Mad Catz gaming console will support Google Play out of the box
When the Ouya was first announced, the idea was met with quite a few mixed opinions. Some felt the idea of an Android gaming micro-console was an odd proposition, others felt it was genius. Since then, we’ve seen quite a few companies rise up with their own Android gaming system offerings, such as the Gamestick or Bluestacks Gamepop. Now well-known accessory maker Mad Catz is jumping into the fray as well.
First, its worth noting that the pictured device is a prototype, and while the looks could end up staying the same – the hardware specs aren’t 100% official just yet. We do know that the plan is for the M.O.J.O to feature 16GB internal storage when it ships, as well as microSD, Bluetooth Smart 4.0 (when the next Android version ships apparently), two USB ports, HDMI, a headphone port and Wi-Fi.
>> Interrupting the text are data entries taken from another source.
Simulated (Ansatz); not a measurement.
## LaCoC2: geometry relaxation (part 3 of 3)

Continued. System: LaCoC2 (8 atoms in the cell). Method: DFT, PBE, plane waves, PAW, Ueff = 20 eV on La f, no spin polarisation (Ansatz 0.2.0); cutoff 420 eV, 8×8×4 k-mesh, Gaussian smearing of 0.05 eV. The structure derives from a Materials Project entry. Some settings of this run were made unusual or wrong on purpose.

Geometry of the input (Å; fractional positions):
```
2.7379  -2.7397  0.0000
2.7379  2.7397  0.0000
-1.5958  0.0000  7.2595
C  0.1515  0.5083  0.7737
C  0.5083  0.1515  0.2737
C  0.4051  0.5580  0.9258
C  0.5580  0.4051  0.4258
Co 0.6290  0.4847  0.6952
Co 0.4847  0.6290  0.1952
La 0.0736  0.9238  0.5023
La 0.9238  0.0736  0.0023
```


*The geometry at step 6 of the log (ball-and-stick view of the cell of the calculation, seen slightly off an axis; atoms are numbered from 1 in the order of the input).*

When it comes to controllers, the Mad Catz M.O.J.O will use a modified Mad Catz C.T.R.L.R Bluetooth Controller and will also have support for mice and other peripherals. As for the processor? Mad Catz reports that they are investigating using the Tegra 4 in its final hardware, but hasn’t officially committed to any particular ARM processor.
What makes the Project M.O.J.O. different?
What really makes the Mad Catz console different from competitors is that they aren’t interested in creating a special app library or customized UI for it to work. Apparently the console will directly support Google Play and Amazon AppStore apps, right out of the box. Of course that also limits the possibility exclusives for the console — but regardless, having Google Play is nothing short of good news.
When it comes down to success in the micro-console market, it will likely be determined by a combination of factors such as games library, controller/console design and pricing. With a lighter form factor than even the Ouya and the full power of Google Play, Mad Catz is looking good when it comes to the first two factors.
As for pricing? If the system does come with a Tegra 4 processor, this will pretty much be guaranteed to cost more than the Ouya’s $99 price tag. Still, if Mad Catz can ensure it doesn’t cost too much more, it could have the chance to give its competition a real run for the money.
What do you think of the Mad Catz system, based on what we know? Provided its powered by a Tegra 4 processor, how much would you pay for it?